Derrick Webb, Staff Writer
SARDINIA — In the midst of tears, hugs and comforting words on Tuesday, Eastern senior Bailey Dotson sported a smile.
The senior had just played the final soccer match of her career — a loss to Waynesville in a Division III state semifinal — and was starting to realize she’d never play another minute of high school soccer again.
But while the world seemed like it was crashing down around her and her teammates, for however brief of a moment, she smiled.
With many of her teammates shedding tears, Dotson couldn’t cry because her team’s historic tournament run was over. She was smiling because it happened in the first place.
Eastern added a new chapter to school history books this fall.
The Warriors won their first outright SHAC title since 2010, and then proceeded to win the program’s first-ever district and regional titles before ending their season at 16-2-2. They were one of Ohio’s final 12 teams left standing and the cream of the crop in the Southeast District.
That’s what Dotson’s smile was about. That’s why the senior’s heart was content in a somber moment.
“It still doesn’t seem real. It hasn’t hit me yet,” Dotson said. “Like, at [Monday’s] pep rally, I’m just looking at everyone and thinking, ‘Are we actually the team that did this?’ Like, our name is going to be on the [gymnasium] wall. It’s crazy. It’s just amazing to set a goal and to accomplish it. If we could’ve made it to the finals, that would’ve been great. But we had a great season.”
The Warriors’ story could’ve had multiple endings. But its start — and the reason they ended the season as one of the top four teams in the state — was a singular choice their five seniors made long ago.
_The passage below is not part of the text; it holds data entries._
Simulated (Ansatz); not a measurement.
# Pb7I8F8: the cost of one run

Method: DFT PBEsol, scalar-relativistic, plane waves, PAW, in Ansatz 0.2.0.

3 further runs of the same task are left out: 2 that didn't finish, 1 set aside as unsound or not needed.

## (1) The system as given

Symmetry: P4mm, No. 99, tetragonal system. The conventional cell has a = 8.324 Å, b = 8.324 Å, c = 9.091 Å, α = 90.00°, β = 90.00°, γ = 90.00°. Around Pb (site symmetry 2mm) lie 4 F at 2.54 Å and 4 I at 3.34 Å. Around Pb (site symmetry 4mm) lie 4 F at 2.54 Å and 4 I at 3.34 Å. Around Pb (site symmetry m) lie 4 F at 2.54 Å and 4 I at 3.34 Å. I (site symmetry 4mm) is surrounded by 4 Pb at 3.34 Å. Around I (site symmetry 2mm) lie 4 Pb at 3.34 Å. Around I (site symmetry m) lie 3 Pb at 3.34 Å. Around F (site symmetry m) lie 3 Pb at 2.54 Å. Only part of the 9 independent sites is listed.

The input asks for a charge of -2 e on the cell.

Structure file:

“When we came in as freshmen, soccer wasn’t something big at our school,” senior Mary Litzinger said. “So that was one of our goals. We wanted to keep winning and keep winning to make it something big at our school. Now everyone comes together, comes to games and they cheer us on. It pushed us just a little bit more. The community around us has been amazing.”
So was the Warriors’ performance on the field.
Led by Dotson, Litzinger and fellow seniors Torie Utter, Skylar Gould and Emma Prine, Eastern outscored its opponents by a 79-28 margin. 15 of the 28 goals the team allowed came in two its two losses — against Highlands (Ky.) and Waynesville, who have a combined record of 29-11-1.
RELIVE EASTERN’S HISTORIC TOURNAMENT RUN
They were undefeated in the SHAC, finishing 4-0-1, and breezed through tournament play behind 22 goals in six games and a silencing defense.
But if you would’ve told the Warriors those numbers before the season started, at one time at least, they wouldn’t have believed it.
“At the beginning of the season, we were getting drilled,” Dotson said. “A lot of us were putting our heads down and thinking about how rough this year was going to be. Then we started winning. We just came together as a team. Everyone just fell in love with the game and we’ve had the funnest season ever. I love every single one of these girls.”
The senior class leaves behind a legacy of success. They finish their four-year careers with a mark of 58-16-6 and with an appearance in four consecutive district finals.
Those numbers tell the story. But the culture they’ve created paves the way for future stories to be written.
Junior Rylee Leonard knows that to be true. She’s had the chance to learn from her peers on the pitch and now has the burden of carrying on a winning tradition.
“I couldn’t ask for a better group of girls,” Leonard said. “These girls have goals and they work hard, whether that’s basketball or soccer. In the barn. Anywhere. They just have a drive that’s carried throughout the whole team. I feel like that’s shown each day. [The state tournament] is where that mindset and that work ethic gets you.”
Leonard will be one of six returning starters next fall. She’s joined by Madi Belcher, McKinzie Dotson, Mackenzie Wiles, Emma Litzinger and keeper Alyssa Perkins.
So, to put it simply, there will be high expectations next season.
“We have a bunch of sophomores and juniors who are going to come back and they’re going to be very good,” Eastern coach Dan Silvis said. “I think that group has realized that not only is this team a good team, I think they’re looking into the future, saying, ‘Hey, we can do this.’ That’s something that our entire program is thinking about. From junior high to high school.”
That doesn’t mean this year’s group of outgoing veterans won’t be missed or forgotten. After all, they’re the group that’s responsible for laying the foundation and trailblazing the path.
Their names and what they accomplished together will be talked about with generations to come. They’ve solidified themselves in school folklore.
“I’m not crying because we lost. I’m crying because it’s over,” Litzinger said after Tuesday’s state semifinal. “I don’t want it to be done. We’re just all a family. I love how we can come to each other and talk about anything. We have so much fun with each other. It’s just bittersweet.”